In 2010, Steam was a curated storefront. A few hundred games shipped that year. Then the gates opened: Greenlight, then Direct, then a tidal wave of small studios. This study tracks how a trickle became a flood, and asks what happens to discoverability when nearly nineteen thousand games launch in one year.
From 277 games a year to almost 19,000
The climb is brutal. 277 games in 2010 became 18,847 in 2024, a roughly 68-fold jump and about 35% compound growth a year. The solid line is the record. The dashed line is a damped-trend forecast: it expects growth to keep going but to bend, not to keep exploding.
Sixty-eight times bigger, in one decade
Lined up against 2010, every later year is a multiple. By 2016 the annual count was already 15× the 2010 baseline; by 2024 it was 68×. The platform did not grow, it compounded.

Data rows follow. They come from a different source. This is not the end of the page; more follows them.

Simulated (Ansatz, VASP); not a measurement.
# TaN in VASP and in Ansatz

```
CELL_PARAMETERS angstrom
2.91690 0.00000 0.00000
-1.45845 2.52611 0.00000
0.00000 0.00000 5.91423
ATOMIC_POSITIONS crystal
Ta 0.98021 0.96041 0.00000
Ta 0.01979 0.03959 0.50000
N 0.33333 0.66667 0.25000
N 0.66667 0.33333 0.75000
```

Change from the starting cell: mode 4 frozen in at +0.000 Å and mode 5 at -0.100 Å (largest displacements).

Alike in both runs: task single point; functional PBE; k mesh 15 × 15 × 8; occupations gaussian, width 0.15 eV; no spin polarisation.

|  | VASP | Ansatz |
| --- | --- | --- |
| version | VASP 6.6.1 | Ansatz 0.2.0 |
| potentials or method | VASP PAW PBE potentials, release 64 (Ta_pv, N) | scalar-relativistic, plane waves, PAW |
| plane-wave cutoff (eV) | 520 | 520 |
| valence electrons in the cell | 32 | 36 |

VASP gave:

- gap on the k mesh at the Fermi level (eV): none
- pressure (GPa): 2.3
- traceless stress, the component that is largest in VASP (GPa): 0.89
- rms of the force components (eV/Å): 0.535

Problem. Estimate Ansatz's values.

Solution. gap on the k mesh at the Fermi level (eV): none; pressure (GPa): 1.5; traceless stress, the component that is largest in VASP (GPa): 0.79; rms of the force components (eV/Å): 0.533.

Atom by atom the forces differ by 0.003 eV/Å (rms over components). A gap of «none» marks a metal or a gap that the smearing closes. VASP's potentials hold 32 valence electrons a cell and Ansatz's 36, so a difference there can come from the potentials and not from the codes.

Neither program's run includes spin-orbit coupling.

Past 40,000 a year by 2030, if the pace holds
The damped model lands near 41,000 releases in 2030, with an 80% band from about 37,000 to 44,000. Treat it as a trajectory, not a prophecy: it assumes the recent pace continues, and many expect the curve to flatten as the market saturates. Either way the real story is no longer growth, it is discovery. When tens of thousands of games ship a year, getting seen is the hard part, and that is exactly the kind of question data can answer.